Towards total automation?

The future of humans and machines

·

    On 7 May 2016, Joshua Brown put his Tesla model S into autopilot mode. The car drove full speed under a trailer. He died in the crash. (1) While the company suggested that statistically Tesla is still doing quite well – this was the first death in 130 million miles, a much better rate than the general one in the U.S. – the accident raises questions about automated cars. Will drivers trust their autopilot too much? Can autopilot systems in cars get smart enough to avoid these kinds of accidents? Can humans stay attentive when the steering of the car is taken over by the autopilot? Is a death caused by automation worse, i.e. less acceptable, than a death caused by a mistake of a human driver? Are we prepared to accept the risks, and if not, why are we prepared to accept the risks in the case of airplanes? Should we have self-driving cars at all?

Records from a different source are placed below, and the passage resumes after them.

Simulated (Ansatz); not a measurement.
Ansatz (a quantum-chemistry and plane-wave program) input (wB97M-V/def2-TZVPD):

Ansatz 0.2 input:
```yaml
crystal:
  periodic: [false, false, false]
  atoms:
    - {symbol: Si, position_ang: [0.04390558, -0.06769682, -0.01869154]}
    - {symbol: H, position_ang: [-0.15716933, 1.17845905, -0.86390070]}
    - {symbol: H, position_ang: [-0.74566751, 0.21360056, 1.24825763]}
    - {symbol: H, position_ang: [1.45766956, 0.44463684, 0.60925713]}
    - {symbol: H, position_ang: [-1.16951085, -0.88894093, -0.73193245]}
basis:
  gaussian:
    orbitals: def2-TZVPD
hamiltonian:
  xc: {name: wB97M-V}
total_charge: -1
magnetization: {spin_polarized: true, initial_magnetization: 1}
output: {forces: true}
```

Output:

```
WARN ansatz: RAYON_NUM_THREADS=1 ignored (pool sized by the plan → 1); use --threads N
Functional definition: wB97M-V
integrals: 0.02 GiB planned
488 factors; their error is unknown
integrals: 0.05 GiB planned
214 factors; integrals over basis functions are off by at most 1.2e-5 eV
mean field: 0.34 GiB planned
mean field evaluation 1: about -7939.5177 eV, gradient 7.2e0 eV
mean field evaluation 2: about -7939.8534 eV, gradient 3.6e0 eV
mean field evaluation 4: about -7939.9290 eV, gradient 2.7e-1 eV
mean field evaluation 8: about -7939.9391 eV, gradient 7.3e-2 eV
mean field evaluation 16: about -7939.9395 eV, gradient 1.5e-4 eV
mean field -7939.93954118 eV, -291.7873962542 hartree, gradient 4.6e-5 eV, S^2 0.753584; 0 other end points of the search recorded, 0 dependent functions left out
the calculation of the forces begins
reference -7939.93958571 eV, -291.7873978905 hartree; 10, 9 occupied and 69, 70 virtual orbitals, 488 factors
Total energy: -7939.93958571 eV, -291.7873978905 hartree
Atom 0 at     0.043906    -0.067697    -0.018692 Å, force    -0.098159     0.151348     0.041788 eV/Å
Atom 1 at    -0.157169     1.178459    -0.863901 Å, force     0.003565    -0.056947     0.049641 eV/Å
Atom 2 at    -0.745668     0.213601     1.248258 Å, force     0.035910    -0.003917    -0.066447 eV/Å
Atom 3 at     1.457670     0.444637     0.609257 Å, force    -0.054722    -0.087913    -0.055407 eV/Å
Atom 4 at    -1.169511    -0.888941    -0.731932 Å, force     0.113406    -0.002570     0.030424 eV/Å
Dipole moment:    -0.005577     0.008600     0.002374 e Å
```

    These problems are not unique to self-driving cars. There are plans to automate many technologies in many domains of life. Developments in the areas of robotics and artificial intelligence seem to be accelerating. A lot of research money is put into these domains by governments and by big companies such as Google. There are plans for automation in the military (drones for instance) and even health care – a domain which is traditionally seen as requiring humans –sees the introduction of “care robots”. Automation is no longer confined to the factories; the robots are there. But what can be automated, and what should be automated? And are we prepared to take the risks? What are the ethical and legal consequences?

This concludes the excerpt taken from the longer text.